Philadelphia Inquirer – May 30, 1885
A War Trophy—Senator Sewell’s Departure and Other Camden Items.
Coroner Green, of Woodbury, assisted by Prosecutor of the Pleas of Gloucester county, Belmont Perry, yesterday held at Paulsboro the inquest on the death of Henry Day, who was drowned off the sloop Ella on the 19th instant. Several witnesses were examined, who testified that the crew of the sloop, while in Chester, had been drinking freely. Samuel Cox and Joseph Featherstone, fishermen, were in the vicinity of the sloop when Day was drowned and testified to seeing a fight on board. A man in a white hat (William Campbell), was scuttling with Day. They saw him strike Day, who fell overboard. The captain lowered a boat, which capsized and before the witnesses could render assistance he sank out of sight. The jury retired and, after a short deliberation, rendered the following verdict, “That Henry F. Day was drowned off the sloop Ella, lying in the Delaware river in the Jersey channel, near “Elijah’s” dock, opposite the shore of and in Logan township, Gloucester County, May 19, caused by being knocked overboard by a short man wearing a white hat, and by the evidence designated as ‘Billy’ Campbell, and that Samuel Tuttle and Thomas A. Joslyn were accessories thereto.” The prosecutor ordered the prisoners to be kept in confinement at Woodbury for trial. Campbell on the charge of manslaughter and Joslyn and Tuttle as accessories after the fact. Application will be made on Monday to have the prisoners released on habeas corpus.

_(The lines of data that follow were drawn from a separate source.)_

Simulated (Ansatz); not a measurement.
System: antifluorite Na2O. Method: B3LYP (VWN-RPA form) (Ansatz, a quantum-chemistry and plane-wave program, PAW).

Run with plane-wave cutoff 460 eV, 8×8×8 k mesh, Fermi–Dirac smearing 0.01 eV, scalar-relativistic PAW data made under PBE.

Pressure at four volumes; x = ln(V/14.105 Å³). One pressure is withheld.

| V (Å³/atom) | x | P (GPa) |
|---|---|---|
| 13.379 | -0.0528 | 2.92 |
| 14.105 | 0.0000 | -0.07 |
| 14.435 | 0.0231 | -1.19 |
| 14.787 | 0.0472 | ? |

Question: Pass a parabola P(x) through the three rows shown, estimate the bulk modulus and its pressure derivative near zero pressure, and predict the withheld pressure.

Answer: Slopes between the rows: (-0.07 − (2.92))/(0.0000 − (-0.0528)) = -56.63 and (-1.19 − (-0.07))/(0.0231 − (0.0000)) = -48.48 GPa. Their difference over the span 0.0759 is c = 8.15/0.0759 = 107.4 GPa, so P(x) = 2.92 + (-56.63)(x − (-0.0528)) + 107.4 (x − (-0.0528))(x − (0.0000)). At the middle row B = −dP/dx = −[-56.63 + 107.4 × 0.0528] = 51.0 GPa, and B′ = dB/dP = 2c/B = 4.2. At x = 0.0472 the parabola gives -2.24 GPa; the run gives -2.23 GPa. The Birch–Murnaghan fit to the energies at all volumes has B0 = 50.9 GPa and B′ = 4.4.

John Evans, Register of Deeds of Camden county, has presented Hatch Post, No. 37, G.A.R., a handsome rebel flag captured by him during the late rebellion.
United States Senator William J. Sewell, vice president of the West Jersey Railroad Company, left Camden yesterday for Jersey City, where he intended remaining over night. This morning he will take the steamer Westerland for Europe where he intends making a three months’ sojourn.
Mrs. Matilda Schull [Ed note: Husband, Carl], a middle aged lady, residing on Atlantic avenue, near Third, in the Fifth ward, Camden, was struck and instantly killed yesterday morning by an express train on the West Jersey Railroad. Coroner H. H. Davis took charge of the remains and will hold an inquest. She with her husband were walking down the track and in endeavoring to get out of the way of the outward bound train got into the way of the morning Bridgeton express, with fatal results.